Monday, June 21, 2010
On Being Homewell
Every Sunday night I get a fuzzy view of my parents on my computer screen, mugs to mouth, sleepy hair and eyes and morning-time voices, “Is that my baby?” they sometimes say when I appear in a box on my dad’s laptop screen, occasionally with a mug of tea up to my mouth. In winter they sat in the sun room on the leather swivel chairs but now that it's nice out they usually sit on the porch while they talk to me. I can see a strip of brown wicker behind their necks and the yellow-green (so different from Taiwan’s blue-green!) of the background. Sometimes they are disfigured, discolored, pixilated and prickling with olive-green undertones like Leondardo da Vinci portraits. Sometimes they freeze with their mouths open as though they’re burping and I laugh and call Max to come look. In the winter they brought the computer to the window to show me the white lake, sky, ground, split with trunks and bare branches of trees.
This past Sunday I almost missed my date with them. I frantically signed on to Skype, felt such relief at seeing my dad’s name on the contact list and wasted no time calling him, fearing the name would leave and the chance to hear his voice, mom's voice. After connecting and disconnecting chords, enabling sound and internet sharing the video let us down. Catching just a glimpse of green and wicker chair and a lock of wavy red hair around an ear, I actually started to cry.
People here think of me as homesick because I talk to my parents every week. This always surprises me. I don’t feel homesick. I miss the comfort and friendship of my parents, miss witnessing the growing my brothers have been doing and wish that they were witnessing my recent unwinding. Despite distance and the weeks or months gone by without talking to my best friends I still feel connected and dependent on them, still take comfort in their loyalty and their intimate understandings of me. Sometimes when I get upset it is because I miss the feeling of my family's love and my friends’ love, or something goes wrong and I think about how much more right everything would feel if I could just be with so-and-so, but I don’t feel scared or inconsolable in Taiwan. I feel capable and present. It makes me happy to think of my homes, not sick. And while I’ve learned that I want to be closer to my parents and my brothers and grandparents and aunts and uncles and cousins and friends and neighbors, that I want to see them and touch them and witness their lives, I don’t feel lost without them, just a little less found. But then there I was crying after catching a glimpse of my brother Dusty’s long hair.
This past Sunday, for the first time, I considered the possibility that these observers of my life in Taiwan got it right, that I am a homesick person. All I know for sure is that whatever I am I am glad to be it.

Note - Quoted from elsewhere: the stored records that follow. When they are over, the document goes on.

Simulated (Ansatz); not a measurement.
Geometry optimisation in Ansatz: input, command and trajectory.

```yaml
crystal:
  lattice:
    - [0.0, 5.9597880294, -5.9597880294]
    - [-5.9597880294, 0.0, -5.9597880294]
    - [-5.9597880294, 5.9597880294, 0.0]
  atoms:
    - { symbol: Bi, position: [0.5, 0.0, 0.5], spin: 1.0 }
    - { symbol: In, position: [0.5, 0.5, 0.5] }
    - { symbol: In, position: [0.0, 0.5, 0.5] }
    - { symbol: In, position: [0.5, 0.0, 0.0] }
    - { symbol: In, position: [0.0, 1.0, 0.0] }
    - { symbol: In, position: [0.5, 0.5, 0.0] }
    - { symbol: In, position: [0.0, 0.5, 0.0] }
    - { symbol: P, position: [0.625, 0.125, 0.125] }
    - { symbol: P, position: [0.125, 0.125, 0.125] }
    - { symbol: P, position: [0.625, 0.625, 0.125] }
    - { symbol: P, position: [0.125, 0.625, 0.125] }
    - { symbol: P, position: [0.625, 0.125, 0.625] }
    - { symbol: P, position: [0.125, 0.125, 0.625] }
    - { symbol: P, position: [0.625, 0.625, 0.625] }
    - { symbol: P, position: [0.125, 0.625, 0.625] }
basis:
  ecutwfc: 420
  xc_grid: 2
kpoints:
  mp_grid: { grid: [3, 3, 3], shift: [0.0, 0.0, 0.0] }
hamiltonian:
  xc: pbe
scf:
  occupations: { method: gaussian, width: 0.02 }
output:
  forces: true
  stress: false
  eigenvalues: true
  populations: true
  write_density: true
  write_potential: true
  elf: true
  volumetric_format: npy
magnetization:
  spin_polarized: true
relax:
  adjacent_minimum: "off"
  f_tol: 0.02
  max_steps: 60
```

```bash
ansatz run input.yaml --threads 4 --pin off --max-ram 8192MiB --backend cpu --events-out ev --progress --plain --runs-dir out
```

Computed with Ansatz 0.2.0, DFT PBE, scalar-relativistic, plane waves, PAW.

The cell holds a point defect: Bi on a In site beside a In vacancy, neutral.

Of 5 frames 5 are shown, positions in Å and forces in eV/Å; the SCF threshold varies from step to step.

Later I want to write about red bean treats, the runt of the classroom litter and the fact that now I meet with smells and sights and strangers as someone who has lived in Taiwan, with comfort and a degree of expectation and familiarity that startles me when I remember to consider it.
This is a place where I could make another home if I wanted to. But “wanting to” (or not) is the choice that forks roads and put a distance between myself and people I might have come to know here and ways I might have lived here. I’ve come to know Kiah, to know Max, and Sam, and myself so much better. I’ve made things, and stumbled upon or pushed through to new lookouts.
P.S. Cheers to the retirement of the “Sad Blog”--this one’s for you, Dad!